Problem
I'm trying to find a flexible way to parse email content. Below is an example of dummy email text I'm working with. I'd also like to avoid regular expressions if at all possible. However, at this point of my problem solving process I'm beginning to think it's inevitable. Note that this is only a small dummy subset of a full email. What I need is to parse every field (e.g. Ticket No, Cell Phone) into their respective data types. Lastly, some fields are not guaranteed to be present in the email (you'll see in my current solution shown below why this is a problem).
Header Code:EMERGENCY
Ticket No: 123456789 Seq. No: 2
Update of:
Original Call Date: 01/02/2011 Time: 11:17:03 AM OP: 1102
Second Call Date: 01/02/2011 Time: 12:11:00 AM OP:
Company: COMPANY NAME
Contact: CONTACT NAME Contact Phone: (111)111-1111
Secondary Contact: SECONDARY CONTACT
Alternate Contact: Altern. Phone:
Best Time to Call: AFTER 4:30P Fax No: (111)111-1111
Cell Phone: Pager No:
Caller Address: 330 FOO
FOO AVENUE 123
Current Solution
For this simple example I'm successfully able to parse most fields with the function below.

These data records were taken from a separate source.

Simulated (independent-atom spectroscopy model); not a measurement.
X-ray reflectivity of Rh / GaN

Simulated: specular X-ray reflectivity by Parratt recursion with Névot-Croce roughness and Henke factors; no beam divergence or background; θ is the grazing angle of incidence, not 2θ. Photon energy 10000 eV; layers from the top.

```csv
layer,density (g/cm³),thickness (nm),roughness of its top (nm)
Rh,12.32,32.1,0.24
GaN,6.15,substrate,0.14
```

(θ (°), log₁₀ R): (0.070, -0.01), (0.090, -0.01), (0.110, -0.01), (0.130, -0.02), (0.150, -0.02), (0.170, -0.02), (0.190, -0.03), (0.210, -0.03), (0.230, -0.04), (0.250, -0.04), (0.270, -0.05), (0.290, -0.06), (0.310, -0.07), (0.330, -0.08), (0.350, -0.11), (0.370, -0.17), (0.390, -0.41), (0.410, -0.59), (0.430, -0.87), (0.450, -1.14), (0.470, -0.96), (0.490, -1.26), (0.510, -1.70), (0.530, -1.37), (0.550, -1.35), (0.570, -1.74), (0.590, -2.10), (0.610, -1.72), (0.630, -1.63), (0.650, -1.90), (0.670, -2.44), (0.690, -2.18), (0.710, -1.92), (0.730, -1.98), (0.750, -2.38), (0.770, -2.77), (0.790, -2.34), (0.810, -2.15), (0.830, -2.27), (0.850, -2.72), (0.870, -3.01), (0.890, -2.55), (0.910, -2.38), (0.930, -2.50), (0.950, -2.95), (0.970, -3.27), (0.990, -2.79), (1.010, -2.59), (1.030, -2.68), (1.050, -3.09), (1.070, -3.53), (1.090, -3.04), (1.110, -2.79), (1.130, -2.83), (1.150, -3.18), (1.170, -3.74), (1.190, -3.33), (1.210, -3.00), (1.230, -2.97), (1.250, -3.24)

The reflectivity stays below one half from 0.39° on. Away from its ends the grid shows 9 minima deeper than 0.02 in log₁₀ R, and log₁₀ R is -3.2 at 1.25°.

private T BetweenOperation<T>(string emailBody, string start, string end)
{
var culture = StringComparison.InvariantCulture;
int startIndex =
emailBody.IndexOf(start, culture) + start.Length;
int endIndex =
emailBody.IndexOf(end, culture);
int length = endIndex - startIndex;
if (length < 0) return default(T);
return (T)Convert.ChangeType(
emailBody.Substring(startIndex, length).Trim(),
typeof(T));
}
Essentially, my idea was that I could parse the content between two fields. For example, I could the header code by doing
// returns "EMERGENCY"
BetweenOperation<string>("email content", "Header Code:", "Ticket No:")
This approach however has many flaws. One big flaw being that the end
field is not always present . As you can see there are some similar keys with identical keywords that don't parse quite right, such as "Contact" and "Secondary Contact". This causes the parser to fetch too much information. Also, if my end field is not present I'll be getting some unpredictable result. Lastly, I can parse entire lines to then pass it to BetweenOperation<T>
using this.
private string LineOperation(string startWithCriteria)
{
string[] emailLines = EmailBody.Split(new[] { '\n' });
return
emailLines.Where(emailLine => emailLine.StartsWith(startWithCriteria))
.FirstOrDefault();
}
We would use LineOperation
in some cases where the field name is not unique (e.g. Time) and feed the result to BetweenOperation<T>
.
Question
How can parse the content shown above based on keys. Keys being "Header Code" and "Cell Phone" for example. Note that I don't think that parsing based on spaces of tabs because some of fields can be several lines long (e.g. Caller Address) or contain no value at all (e.g. Altern Phone).
Thank you.